Dated: April 12, 2005 /s/ BRUCE R. CHIZEN
Bruce R. Chizen
Chief Executive Officer
46
EXHIBIT 31.2
CERTIFICATION
I, Murray J. Demo, Senior Vice President and Chief Financial Officer of the registrant, certify that:
1. I have reviewed this quarterly report on Form 10-Q of Adobe Systems Incorporated;
2. Based on my knowledge, this report does not contain any untrue statement of a material fact or
omit to state a material fact necessary to make the statements made, in light of the circumstances
under which such statements were made, not misleading with respect to the period covered by
this report;
3. Based on my knowledge, the financial statements, and other financial information included in
this report, fairly present in all material respects the financial condition, results of operations
and cash flows of the registrant as of, and for, the periods presented in this report;
4. The registrant’s other certifying officer and I are responsible for establishing and maintaining
disclosure controls and procedures (as defined in Exchange Act Rules 13a-15(e) and 15d-15(e))

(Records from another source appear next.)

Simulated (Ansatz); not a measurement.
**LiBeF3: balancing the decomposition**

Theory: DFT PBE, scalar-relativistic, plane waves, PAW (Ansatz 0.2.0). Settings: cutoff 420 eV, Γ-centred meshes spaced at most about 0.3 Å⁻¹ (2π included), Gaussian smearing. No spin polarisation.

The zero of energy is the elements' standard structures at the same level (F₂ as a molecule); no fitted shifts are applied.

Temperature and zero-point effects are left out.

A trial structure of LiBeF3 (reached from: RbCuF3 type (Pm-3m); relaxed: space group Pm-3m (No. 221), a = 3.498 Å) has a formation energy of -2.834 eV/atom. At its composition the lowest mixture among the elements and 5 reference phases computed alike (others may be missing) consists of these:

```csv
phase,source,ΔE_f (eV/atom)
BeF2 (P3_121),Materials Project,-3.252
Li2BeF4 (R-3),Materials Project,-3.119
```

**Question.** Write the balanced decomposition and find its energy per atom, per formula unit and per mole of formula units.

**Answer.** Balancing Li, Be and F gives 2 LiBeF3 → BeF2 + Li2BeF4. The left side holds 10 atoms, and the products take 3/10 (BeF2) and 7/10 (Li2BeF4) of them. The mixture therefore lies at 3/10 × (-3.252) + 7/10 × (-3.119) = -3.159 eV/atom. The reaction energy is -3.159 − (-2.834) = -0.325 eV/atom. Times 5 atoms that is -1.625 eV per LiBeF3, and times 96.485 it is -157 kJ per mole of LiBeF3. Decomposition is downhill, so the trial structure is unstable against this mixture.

and internal control over financial reporting (as defined in Exchange Act Rules 13a-15(f) and
15d-15(f)) for the registrant and have:
(a) Designed such disclosure controls and procedures, or caused such disclosure controls
and procedures to be designed under our supervision, to ensure that material
information relating to the registrant, including its consolidated subsidiaries, is made
known to us by others within those entities, particularly during the period in which
this report is being prepared;
(b) Designed such internal control over financial reporting, or caused such internal
control over financial reporting to be designed under our supervision, to provide
reasonable assurance regarding the reliability of financial reporting and the
preparation of financial statements for external purposes in accordance with generally
accepted accounting principles;
(c) Evaluated the effectiveness of the registrant’s disclosure controls and procedures and
presented in this report our conclusions about the effectiveness of the disclosure
controls and procedures, as of the end of the period covered by this report based on
such evaluation; and
(d) Disclosed in this report any change in the registrant’s internal control over financial
reporting that occurred during the registrant’s most recent fiscal quarter (the
registrant’s fourth fiscal quarter in the case of an annual report) that has materially
affected, or is reasonably likely to materially affect, the registrant’s internal control
over financial reporting; and
5. The registrant’s other certifying officer and I have disclosed, based on our most recent
evaluation of internal control over financial reporting, to the registrant’s auditors and the audit
committee of the registrant’s board of directors (or persons performing the equivalent
functions):
(a) All significant deficiencies and material weaknesses in the design or operation of
internal control over financial reporting which are reasonably likely to adversely
affect the registrant’s ability to record, process, summarize and report financial
information; and
(b) Any fraud, whether or not material, that involves management or other employees
who have a significant role in the registrant’s internal control over financial reporting.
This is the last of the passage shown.